Australian company Cooper Energy has completed a development plan for its Sole gas project off Australia and is looking to sanction it in March 2017 with first gas expected two years later.
The Sole gas project involves the development of the Sole field in the Gippsland Basin, offshore Victoria to supply approximately 25 PJ of gas per annum from 2019. Cooper Energy is the 100% interest holder in Sole.
The Australian company informed on Monday that the project has now advanced to the final stage before commitment.
The finalization of the field development plan, signing of heads of agreement with APA to own and operate the Orbost Gas Plant and achievement of gas contracting targets enable the final financing process to start with a view to project sanction in March 2017.
Cooper Energy Managing Director, David Maxwell, said: “We now have the project and the commercial relationships that reduce technical and construction risks substantially, reduces the capital requirement for Cooper Energy, increases gas resources and offers the potential for increased production in the all-important early years.”

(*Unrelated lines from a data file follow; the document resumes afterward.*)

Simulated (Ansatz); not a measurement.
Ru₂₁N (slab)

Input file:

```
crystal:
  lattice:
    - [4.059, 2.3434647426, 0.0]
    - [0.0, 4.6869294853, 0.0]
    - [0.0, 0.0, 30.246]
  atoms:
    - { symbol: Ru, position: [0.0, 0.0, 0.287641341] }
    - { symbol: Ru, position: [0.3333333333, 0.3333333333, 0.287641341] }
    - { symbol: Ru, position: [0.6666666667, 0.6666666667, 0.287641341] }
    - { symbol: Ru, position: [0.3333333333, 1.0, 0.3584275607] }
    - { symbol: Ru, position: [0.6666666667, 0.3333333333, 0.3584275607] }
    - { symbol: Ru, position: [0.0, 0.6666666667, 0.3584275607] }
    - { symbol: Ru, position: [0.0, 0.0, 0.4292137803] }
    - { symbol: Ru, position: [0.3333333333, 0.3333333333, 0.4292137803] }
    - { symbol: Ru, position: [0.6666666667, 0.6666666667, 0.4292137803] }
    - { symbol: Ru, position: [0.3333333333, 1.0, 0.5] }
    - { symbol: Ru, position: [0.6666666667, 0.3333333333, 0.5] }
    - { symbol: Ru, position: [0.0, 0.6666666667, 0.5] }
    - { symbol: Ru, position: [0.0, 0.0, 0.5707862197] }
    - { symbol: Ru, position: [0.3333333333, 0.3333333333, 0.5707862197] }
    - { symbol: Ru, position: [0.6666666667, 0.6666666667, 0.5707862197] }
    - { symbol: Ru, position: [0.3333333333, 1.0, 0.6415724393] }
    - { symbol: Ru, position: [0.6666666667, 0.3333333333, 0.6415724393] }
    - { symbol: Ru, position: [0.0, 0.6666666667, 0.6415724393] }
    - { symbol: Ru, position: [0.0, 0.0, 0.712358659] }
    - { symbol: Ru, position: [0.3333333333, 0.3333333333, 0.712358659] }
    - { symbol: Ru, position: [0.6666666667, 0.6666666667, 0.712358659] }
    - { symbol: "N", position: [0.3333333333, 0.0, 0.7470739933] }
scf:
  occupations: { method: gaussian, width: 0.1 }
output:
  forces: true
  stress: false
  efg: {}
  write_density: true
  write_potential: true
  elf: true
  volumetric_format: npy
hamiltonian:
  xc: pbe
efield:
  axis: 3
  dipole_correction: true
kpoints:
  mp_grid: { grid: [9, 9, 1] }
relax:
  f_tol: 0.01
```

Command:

Also on Monday, Cooper Energy and APA Group, Australia’s gas infrastructure provider, jointly announced the execution of a non-binding Heads of Agreement (HoA) aligning the two companies in the development of Gippsland Basin gas projects to bring new sources of gas supply to south east Australia.
Maxwell commented: “We are delighted at the opportunity to join with APA in developing our Gippsland Basin gas as provided for by the Heads of Agreement announced today. Their involvement will strengthen the project further and enable Cooper Energy to concentrate our efforts on exploration, upstream development and production and gas commercialization.”
He added: “We are now approaching project go-ahead having retained 100% of our upstream equity in the project, and thereby preserved maximum exposure to the value uplift that typically occurs between project sanction and first gas. We now move into completing the final phase of the funding process, the last step in enabling the project’s development.”
Deal with APA
Under the heads of agreement with APA, the two companies have agreed to exclusively negotiate APA’s acquisition, upgrade, and operation of the strategically located Orbost Gas Plant in conjunction with Cooper Energy’s development of the Sole gas field.
The transaction will streamline the Sole Gas Project by separating funding, development and operating responsibilities for the gas processing infrastructure and upstream elements, whilst also encouraging the utilization of the Orbost Gas Plant as a hub for other new gas projects such as the Manta gas field.
According to the agreement, APA will acquire the Orbost Gas Plant from Cooper Energy for an amount reflecting Cooper Energy’s expenditure on the Orbost Gas Plant in respect of the Sole gas project. As owner of the Orbost Gas Plant, APA will fund all capital expenditure associated with the expansion and upgrade of the plant to process natural gas from the Sole gas project. Capital expenditure for the upgrade is anticipated to be approximately A$250 million.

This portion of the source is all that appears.